The report also found that more than a quarter of banks struggle with monolithic and inflexible infrastructures, with 75% of the executives prioritising costs towards keeping current systems running over innovating new value propositions.
Capgemini said that payment firms should ‘embrace composability’ that lets them select and assemble building blocks in various combinations to satisfy customer requirements. From this, companies can configure their offerings to best align with SME needs.
A key technology being adopted by banks is distributed ledger technology, which is emerging as a big advantage for thriving in the modern day. The study found that 64% of SMBs believe DLT could emerge as a viable complimentary option to existing payment networks, as B2B cross-border transactions on the blockchain continue to grow alongside cryptocurrency transactions.

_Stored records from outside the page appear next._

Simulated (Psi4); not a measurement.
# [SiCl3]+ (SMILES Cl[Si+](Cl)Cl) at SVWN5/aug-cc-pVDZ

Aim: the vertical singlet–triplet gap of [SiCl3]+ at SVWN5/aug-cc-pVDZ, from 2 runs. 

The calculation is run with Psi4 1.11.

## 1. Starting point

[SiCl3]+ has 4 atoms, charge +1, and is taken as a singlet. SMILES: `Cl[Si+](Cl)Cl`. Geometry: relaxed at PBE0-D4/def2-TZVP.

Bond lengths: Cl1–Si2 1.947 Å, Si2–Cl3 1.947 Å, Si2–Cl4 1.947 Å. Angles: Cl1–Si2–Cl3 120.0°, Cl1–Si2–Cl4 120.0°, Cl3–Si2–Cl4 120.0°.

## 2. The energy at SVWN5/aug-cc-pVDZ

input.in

In addition, the rapid rise of more unregulated crypto assets has led many banks to explore the opportunities deriving from central bank digital currency (CBDC). The report highlighted that those looking to become industry frontrunners are already scaling DLT use cases for the next wave of growth opportunities.
Capgemini global head of payments and cards Jeroen Hölscher said, “Small and medium businesses are the backbone of global economic growth, contributing to half of global GDP and global employment. And yet, they are some of the most affected by the recent market volatility. Banks and payment service providers must realign their priorities to capture this untapped value through innovative and experiential payment services.”